[lxc-devel] Kernel bug? Setuid apps and user namespaces

Fri Apr 4 19:10:00 UTC 2014

Quoting Andy Lutomirski (luto at amacapital.net):
> On Fri, Apr 4, 2014 at 11:30 AM, Serge Hallyn <serge.hallyn at ubuntu.com> wrote:
> > Quoting Andy Lutomirski (luto at amacapital.net):
> >> On 04/02/2014 10:32 AM, Serge E. Hallyn wrote:
> >> > (Sorry - the lxc-devel list has moved, so replying to all with the
> >> > correct list address;   please reply to this rather than my previous
> >> > email)
> >> >
> >> > Quoting Serge Hallyn (serge.hallyn at ubuntu.com):
> >> >> Hi Eric,
> >> >>
> >> >> (sorry, I don't seem to have the email I actually wanted to reply
> >> >> to in my mbox, but it is
> >> >> https://lists.linuxcontainers.org/pipermail/lxc-devel/2013-October/005857.html)
> >> >>
> >> >> You'd said,
> >> >>> Someone needs to read and think through all of the corner cases and see
> >> >>> if we can ever have a time when task_dumpable is false but root in the
> >> >>> container would not or should not be able to see everything.
> >> >>>
> >> >>> In particular I am worried about the case of a setuid app calling setns,
> >> >>> and entering a lesser privileged user namespace.  In my foggy mind that
> >> >>> might be a security problem.  And there might be other similar crazy
> >> >>> cases.
> >> >>
> >> >> Can we make use of current->mm->exe_file->f_cred->user_ns?
> >> >>
> >> >> So either always use
> >> >> make_kgid(current->mm->exe_file->f_cred->user_ns, 0)
> >> >> instead of make_kuid(cred->user_ns, 0), or check that
> >> >> (current->mm->exe_file->f_cred->user_ns == cred->user_ns)
> >> >> and, if not, assume that the caller has done a setns?
> >>
> >> Do you have a summary of the issue?  I'm a little lost here.
> >
> > Sure - when running an unprivileged container, tasks which become
> > !dumpable end up with /proc/$pid/fd/ being owned by the global
> > root user, which inside the container is nobody:nogroup.  Examples
> > are the user's sshd threads and apache, and in the past I think I've
> > seen it with logind or getty too.
> 
> Other than the aesthetics, why does this matter?  Things in the
> container who are actually mapped to nobody still can't access those
> files?

Bc root cannot look at the fds.

> The alternative (using the container's owner) sounds a bit scary.

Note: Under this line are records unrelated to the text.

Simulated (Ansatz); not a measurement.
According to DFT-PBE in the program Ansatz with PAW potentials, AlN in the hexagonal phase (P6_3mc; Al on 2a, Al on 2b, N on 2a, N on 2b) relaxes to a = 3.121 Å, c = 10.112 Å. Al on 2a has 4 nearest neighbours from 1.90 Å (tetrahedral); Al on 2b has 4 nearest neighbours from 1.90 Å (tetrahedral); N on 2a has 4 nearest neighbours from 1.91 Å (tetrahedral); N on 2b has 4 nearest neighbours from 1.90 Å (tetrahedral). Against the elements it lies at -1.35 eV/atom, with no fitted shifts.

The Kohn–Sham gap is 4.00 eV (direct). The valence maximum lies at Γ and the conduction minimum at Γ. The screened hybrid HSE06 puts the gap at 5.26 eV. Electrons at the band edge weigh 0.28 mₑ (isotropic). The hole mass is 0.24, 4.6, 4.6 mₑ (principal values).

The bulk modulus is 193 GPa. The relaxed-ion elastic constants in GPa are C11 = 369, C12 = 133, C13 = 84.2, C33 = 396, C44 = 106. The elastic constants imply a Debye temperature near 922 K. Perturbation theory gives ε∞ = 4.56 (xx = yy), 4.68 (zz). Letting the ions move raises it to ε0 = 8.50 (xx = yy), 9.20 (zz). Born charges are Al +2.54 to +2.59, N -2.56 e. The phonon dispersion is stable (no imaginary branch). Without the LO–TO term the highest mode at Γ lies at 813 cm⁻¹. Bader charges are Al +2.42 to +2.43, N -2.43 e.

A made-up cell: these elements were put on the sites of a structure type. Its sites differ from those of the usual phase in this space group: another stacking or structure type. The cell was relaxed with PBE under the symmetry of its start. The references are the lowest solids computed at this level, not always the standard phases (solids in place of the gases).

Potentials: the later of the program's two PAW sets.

If the file being run belongs to the container, why would it be scary?
Bc some fds may have been not closed when the task did execve, where
the previous bprm file may have been on the host?

> >> I suspect that what we really need is to revoke a bunch of proc files
> >> every time a task does anything involving setuid (or, more generally,
> >> any of the LSM_UNSAFE_PTRACE things).
> >
> > setuid, or do you mean setns?  In any case, I'm not thinking through
> > attach (setns'ing into a container) yet, but the cases I'm looking at
> > right now are just a root daemon - already inside the non-init user
> > ns - doing something to become !dumpable, and having its fds become
> > owned by GLOBAL_ROOT_UID.  Since these tasks are running a program
> > which came from inside the non-init userns, I think it's sane to
> > allow root in the non-init userns own any coredumps.
> >
> > Whereas if the program had started as /bin/passwd in the init userns,
> > then coredumps (and /proc/$$/fd/*) should be owned by the GLOBAL_ROOT_UID.
> 
> Gack.
> 
> This is kind of the same problem as the ptrace issue in the credfd
> thread.  Sigh.
> 
> --Andy